Forearms raised to block their faces, two boys slowly circle each other. Grouped around the ring, fellow wrestlers shout words of encouragement. The audience, humming with anticipation, watches as the two mouth a few words to each other. All of a sudden, one of them charges at the other, ducking his head and slamming into his torso. The boy, Mason Kennerly, stumbles back into the ropes around the ring. He uses his momentum to fly at his opponent, arm retracting. With the rest of his strength, he smashes it into the other’s face.
Mason, a senior at Los Altos High School, has found an uncommon career to match his unique personality: professional performance wrestling. A veteran of both Broken Box and the wrestling team, the niche sport is the perfect combination of his two passions.
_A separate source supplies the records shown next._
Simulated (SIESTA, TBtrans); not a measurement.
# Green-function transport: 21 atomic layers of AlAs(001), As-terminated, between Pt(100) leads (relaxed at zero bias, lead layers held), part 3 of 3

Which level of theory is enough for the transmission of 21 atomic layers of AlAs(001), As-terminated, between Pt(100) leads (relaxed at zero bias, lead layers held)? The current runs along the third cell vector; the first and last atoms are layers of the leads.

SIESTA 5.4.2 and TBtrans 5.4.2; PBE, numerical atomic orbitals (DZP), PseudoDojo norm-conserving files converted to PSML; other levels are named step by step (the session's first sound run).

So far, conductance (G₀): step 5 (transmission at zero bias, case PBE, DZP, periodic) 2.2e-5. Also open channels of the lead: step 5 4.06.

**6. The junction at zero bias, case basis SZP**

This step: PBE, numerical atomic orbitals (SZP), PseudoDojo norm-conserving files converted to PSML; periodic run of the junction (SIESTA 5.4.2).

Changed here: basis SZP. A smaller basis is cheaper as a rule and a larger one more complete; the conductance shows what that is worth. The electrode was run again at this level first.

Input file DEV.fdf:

Unlike regular wrestling, performance wrestling is all about pleasing the audience. As each move is executed, the wrestlers inconspicuously whisper commands to each other in order to make a show of the fight. Since the acts are planned from beginning to end, it is made to tell a story. At the base of every one of them, there is a “good guy,” whom the audience roots for, and a “bad guy” that people want to see beaten. Although the results are predetermined, this doesn’t take anything away from the excitement around each match.
“The energy of wrestling fans is unlike any other… wrestling fans, I think, are the most passionate fans on the planet,” Mason said.
To him, part of the appeal of becoming a professional performance wrestler is the reaction he receives from the audience. He loves the overwhelming passion fans feel for the sport and how it translates into the matches. As a result, his lifelong dream is to qualify to perform at Wrestlemania, the top show in the wrestling industry.
Unfortunately, a large disadvantage he faces is his lack of experience. Even now, he regrets not starting official training sooner. Because he thought it was impossible for him to practice until he turned 18, Mason had to pave his own path toward his goal by taking acting classes and working out while continuing to research opportunities online.
“One day, at 3 a.m., I was looking at wrestling schools,” Mason said. “I found one in San Jose, so I looked, and it said that you can come if you are under 18. My entire life just flipped upside down in a matter of a day because I’ve always thought I can only really start my life [once I start wrestling], which [would be] after college.”
Determined as ever, Mason immediately began attending the Pro Wrestling Revolution Training School. However, beginning official training opened a whole new door to issues he hadn’t anticipated, including the pain he’d have to endure. The ring’s wood-paneled surface, which seems comfortably padded, can easily injure wrestlers even when they have their moves planned out. As a result, wrestling trainees devote much of their time to learning how to bump safely. Bumping safely requires the wrestlers to hit the mat at specific angles, spreading out the impact so that no specific body part takes the full force of the fall.
“The first bump [or fall] I ever took knocked the wind out of me so bad I had searing pain all through my midsection, my head got rocked, my tailbone is stinging,” Mason said. “Then you have to get back up and do it fifty more times.”
Troubling physical injuries forced Mason to question whether he wanted to follow through with his dream. Wrestling is one of today’s most dangerous sports because it is so mentally and physically demanding. Yet, Mason has persevered, even with the looming threats of serious injury. He stresses the importance of fearlessness while in the ring as it is his largest mental block. Because of this, he was moved to the advanced class less than a month after joining and began his even more difficult training.
Although performing at Wrestlemania continues to be an important goal for Mason, he is driven by a reason deeper than fame. Being able to use Wrestlemania’s platform would mean that he can reach a wider audience and inspire them by showing them that if he can take such an intense physical beating on a daily basis, they can endure their metaphorical ones too.
“It’s my meaning and my purpose to get to a level where I can inspire as many people as possible,” Mason said. “Wrestlers in a lot of ways have looked at superheroes and super-villains, and that’s why they’re so inspiring. Seeing real life superheroes battle in front of you — you just want to be a part of that, and you want to get inspired by that.”